In this spirit of full disclosure, die-hard Beirut enthusiasts will be far from disappointed with The Rip Tide as a solid, if stingy serving of nine songs. While it’s true to say that Condon’s pop sensibilities are given more of an airing than in previous meetings, there is something of the aloof in his work here.
There’s less of that aching, drowning-six-yards-from-shore beauty from some of the arrangements on début Gulag Orkestar and The Flying Club Cup. Missing, too, is the Brel/Gainsbourg melodrama, all seemingly in the quest for a swath of unbecoming sheen. Still, there's no shame in Condon's failure to hit the prodigious heights of former glories and there are still some remarkable moments throughout The Rip Tide’s modest running time.
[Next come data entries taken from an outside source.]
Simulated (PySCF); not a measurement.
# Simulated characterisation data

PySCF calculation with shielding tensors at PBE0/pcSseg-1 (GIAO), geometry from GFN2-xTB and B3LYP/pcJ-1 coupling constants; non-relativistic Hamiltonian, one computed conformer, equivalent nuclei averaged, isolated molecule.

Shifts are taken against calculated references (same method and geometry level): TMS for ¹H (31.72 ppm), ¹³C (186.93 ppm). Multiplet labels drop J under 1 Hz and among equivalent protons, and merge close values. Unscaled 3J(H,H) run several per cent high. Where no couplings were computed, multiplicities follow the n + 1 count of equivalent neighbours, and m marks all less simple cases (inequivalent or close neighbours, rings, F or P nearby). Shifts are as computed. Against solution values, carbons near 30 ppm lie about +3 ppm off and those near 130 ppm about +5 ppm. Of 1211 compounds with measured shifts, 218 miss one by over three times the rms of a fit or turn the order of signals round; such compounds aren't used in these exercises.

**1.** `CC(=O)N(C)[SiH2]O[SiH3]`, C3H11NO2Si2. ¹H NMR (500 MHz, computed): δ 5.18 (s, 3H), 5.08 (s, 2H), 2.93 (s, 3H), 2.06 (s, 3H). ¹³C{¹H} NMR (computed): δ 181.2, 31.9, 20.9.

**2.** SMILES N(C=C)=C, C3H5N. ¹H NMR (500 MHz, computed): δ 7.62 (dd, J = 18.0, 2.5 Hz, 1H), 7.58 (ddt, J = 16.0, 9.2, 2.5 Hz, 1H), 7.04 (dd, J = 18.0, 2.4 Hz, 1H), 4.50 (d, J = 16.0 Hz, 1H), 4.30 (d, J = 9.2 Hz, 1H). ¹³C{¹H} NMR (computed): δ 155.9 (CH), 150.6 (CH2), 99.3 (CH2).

Vagabond steadily builds to a climax that draws goosebumps in a way not seen since Cliquot’s yearning outro. East Harlem is as solid a first single as you’ll hear all year and Santa Fe is a successful cross pollination of the electric elements from March of the Zapotec and classic Beirut rabble-rousing Gypsy-busk.
Unfortunately, these moments are separated by unremarkable dirges like Payne's Bay and The Peacock, which reveal themselves with the predictability of food poisoning from a mouthful of month-old raw chicken. Hunker down and bury yourself beneath The Flying Club Cup’s horn sections, layered vocal parts and soaring string sections and at the core you had timeless, emotionally-charged melodies – songs in Nantes, The Flying Club Cup, Cherbourg and A Sunday Smile that would stand up to a stripped back acoustic performance but delivered in an endearingly shambolic manner.
Here, we have an accomplished batch of songs, all setting out for a clearly defined goal and meeting it with aplomb – what’s missing is that essentiality. It’s as if in this quest for refinement, the lifeblood of that incredible second effort has been lost. What’s left on The The Rip Tide is the most sophisticated coffee table album of 2011, which is damning it with the faintest praise.
I’ve no doubt that Condon is blessed with the talents to record a truly great album; it’s just not this one. Far from a catastrophe, this offering earns a wrinkled nose, a slight shrug of shoulders, a skip of track.